The Piano Lesson by August Wilson, Directed by Timothy Bond, Seattle Rep through 8 Feb.
I never expected a ghost story from August Wilson. His body of work deals with the African American experience, in particular the effects of the Great Migration up from the South into northern industrial cities, in particular Pittsburgh. Yet here we have what is on one side a conflict between the rural past and urban future, and on the other a story of vengeful ghosts and protective spirits.
The play is set in 1936 Pittsburgh, in the home of Doaker Charles (Derrick Lee Weeden), a railroad cook who lives there with his niece Berniece (Erika LaVonn) and her daughter Maretha (Shiann Welch). Among the belongings is the piano in question, a venerable upright carved with the family's history as slaves in the south.
Setting the play in motion is Berniece's brother Boy Willie (Stephen Tyrone Williams) and his buddy Lymon (Yaegel T. Welch) , who arrive with a truck full of watermelons of questionable provenance and news that the owner of the land their family worked (and the descendant of the family that had owned their family in slavery) had died, fallen/pushed/disposed of in a well, and the land was up for sale. Boy Willie figures that with his current savings, the profits off the watermelons, and selling the family piano, he can afford to buy the land for himself.

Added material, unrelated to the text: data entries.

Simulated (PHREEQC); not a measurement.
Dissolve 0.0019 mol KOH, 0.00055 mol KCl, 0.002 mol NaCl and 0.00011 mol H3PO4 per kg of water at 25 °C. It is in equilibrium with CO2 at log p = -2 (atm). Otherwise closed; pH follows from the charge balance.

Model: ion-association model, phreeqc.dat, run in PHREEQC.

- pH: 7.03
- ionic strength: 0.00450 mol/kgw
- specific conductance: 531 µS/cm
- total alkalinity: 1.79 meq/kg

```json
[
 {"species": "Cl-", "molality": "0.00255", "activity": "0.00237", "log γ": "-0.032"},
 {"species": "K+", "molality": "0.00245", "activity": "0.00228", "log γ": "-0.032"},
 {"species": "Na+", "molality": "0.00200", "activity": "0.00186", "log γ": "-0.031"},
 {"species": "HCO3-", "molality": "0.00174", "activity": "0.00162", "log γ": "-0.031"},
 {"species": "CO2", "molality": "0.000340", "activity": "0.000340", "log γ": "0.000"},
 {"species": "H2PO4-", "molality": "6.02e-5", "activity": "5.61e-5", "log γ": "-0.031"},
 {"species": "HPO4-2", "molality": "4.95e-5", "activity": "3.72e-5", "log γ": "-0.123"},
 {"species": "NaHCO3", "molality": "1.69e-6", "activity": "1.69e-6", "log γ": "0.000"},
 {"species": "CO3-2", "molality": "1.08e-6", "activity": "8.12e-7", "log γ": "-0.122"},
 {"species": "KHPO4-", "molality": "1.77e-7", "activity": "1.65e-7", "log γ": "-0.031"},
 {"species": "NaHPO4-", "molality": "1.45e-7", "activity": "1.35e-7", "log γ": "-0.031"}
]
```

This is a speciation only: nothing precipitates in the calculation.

Berniece will not hear of selling the piano, and that sets the plot in the motion. LaVonn's Berniece is the centerpoint of the play, resisting arguments from all sides as to why she should sell the piano. Boy Willie wants the money for the land. Berniece's suitor Avery (Ken Robinson) thinks that it would help her move on from the death of her husband. Doaker claims neutrality, but sees the parallel between Bernice's husband's death and the death of her father, Doaker's brother, and the effect it left on both women. Berniece remains resolute, through for the wrong reasons, and the depth of the character is brought out by LaVonn.
But Boy Willie was not the only thing that came up from the south. The vengeful spirit of the dead man apparently as followed as well, demanding its own compensation. So while the heart of the play is the contesting of a family relic and with it the family's heritage, the resolution comes from the ever-ratcheting haunting of the house by the descendant of the family's owners.
To be honest, the supernatural is a hard sell on the stage, where the immediacy of the audience creates a danger that it can go into farce. What grounds this particular haunting is the people and their stories. Everyone has their tales in the group, and August Wilson creates a lyrical patter for everyone, in particular Boy Willie, such that you feel after a while that the only thing that keeps him aloft if the stories he tells about himself. There is a long stretch in the final act which is effective monologue as Williams drives everyone else to silence with his nonstop chatter. And indeed, this long running of the mouth provides the perfect setup for a comeuppance at the hands of the ghost.
There is also an undercurrent of violence within August Wilson's works, and guns appear from the outset and haunt the stage with their own presence as well, as the words and tales may go too far and spill out in bloodshed. Blood is rubbing into the finish of the piano itself, with the blood of slavery that it depicts.
So the lesson of The Piano Lesson refers to both the story of the family on the piano, the story about the piano (a variant of the parable of the talents from Matthew) and a lesson of the power of the spirits of the past. I have often dinged the Rep for the shortness of their modern plays, but the past three have been three-hour powerhouses, and exercise the full potential of the stage.